Britain did not stop at transferring Palestinian land to Jewish owners, fighting Palestinians for their daily provisions and pushing them into unemployment. These policies contributed to the economic crisis which befell Palestine1, reaching its zenith with the registration of over 12,000 unemployed Palestinians by the end of 1930.2 Many farmers were forced to turn to unskilled and cheap forms of labor, including cleaning and working in cigarette and tobacco companies.3

  • 1. Himadeh, Said. The Economic System in Palestine. Beirut: The American Printing Press in Beirut, 1939.
  • 2. Kayyali, Abdul Wahhab. Tarikh Filastin al-Hadith [The Modern History of Palestine]. Beirut: al-Mu'assasa al-Arabiyya lil Dirasat wa al-Nashr, 1999, p. 223.
  • 3. Kanafani, Ghassan. The 1936-1939 Revolt: Background, Details and Analysis.” Palestinian Agency for Journalism and Publications. Jerusalem: Nasser Printing Press, p. 30.
Controlling access to Jerusalem 1936

The Mandate authorities’ unilateral decisions and clear favoring of Zionist forces in Palestine led to the growth of the Jewish economy at the expense of the owners of the land. Coupled with poor management and coordination, and the weaknesses of the Palestinian leadership, the British granted the Zionists all the privileges that enabled them to seize the wealth of the country. This seizure was carried out through the acquisition of large companies and projects, such as the Palestine Electricity project, the drainage of the Houla Lake project, and the Tel Aviv port.
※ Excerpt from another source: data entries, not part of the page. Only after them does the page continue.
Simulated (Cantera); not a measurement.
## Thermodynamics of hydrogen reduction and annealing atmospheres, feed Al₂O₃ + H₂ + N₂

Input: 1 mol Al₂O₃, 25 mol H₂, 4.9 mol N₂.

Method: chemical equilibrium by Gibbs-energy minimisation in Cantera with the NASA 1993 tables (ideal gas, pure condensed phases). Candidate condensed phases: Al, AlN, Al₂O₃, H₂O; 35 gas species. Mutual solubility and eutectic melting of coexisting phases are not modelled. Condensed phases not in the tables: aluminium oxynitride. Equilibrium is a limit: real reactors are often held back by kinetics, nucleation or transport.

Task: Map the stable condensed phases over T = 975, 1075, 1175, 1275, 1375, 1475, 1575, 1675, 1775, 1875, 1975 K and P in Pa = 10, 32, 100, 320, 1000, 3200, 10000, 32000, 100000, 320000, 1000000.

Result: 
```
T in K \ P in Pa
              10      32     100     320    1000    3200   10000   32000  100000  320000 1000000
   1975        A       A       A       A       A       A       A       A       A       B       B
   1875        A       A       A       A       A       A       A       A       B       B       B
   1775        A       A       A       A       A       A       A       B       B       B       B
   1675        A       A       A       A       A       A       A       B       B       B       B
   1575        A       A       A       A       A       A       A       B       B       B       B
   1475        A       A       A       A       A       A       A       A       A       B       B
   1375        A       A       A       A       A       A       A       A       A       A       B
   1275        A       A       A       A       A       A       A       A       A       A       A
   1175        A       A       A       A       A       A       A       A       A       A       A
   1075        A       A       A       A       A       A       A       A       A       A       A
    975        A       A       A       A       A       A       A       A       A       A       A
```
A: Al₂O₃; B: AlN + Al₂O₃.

By the mid-1930s, Palestinians reaching their breaking point after British colonialism and Zionist colonization stripped them of their means of survival. This set the stage for the outbreak of revolution.

Peasants in Revolt

Throughout the Mandate years, peasants and farmers were struck hard after the systematic dispossession of their lands. Unemployed, unable to provide for their families, they revolted against colonial policies.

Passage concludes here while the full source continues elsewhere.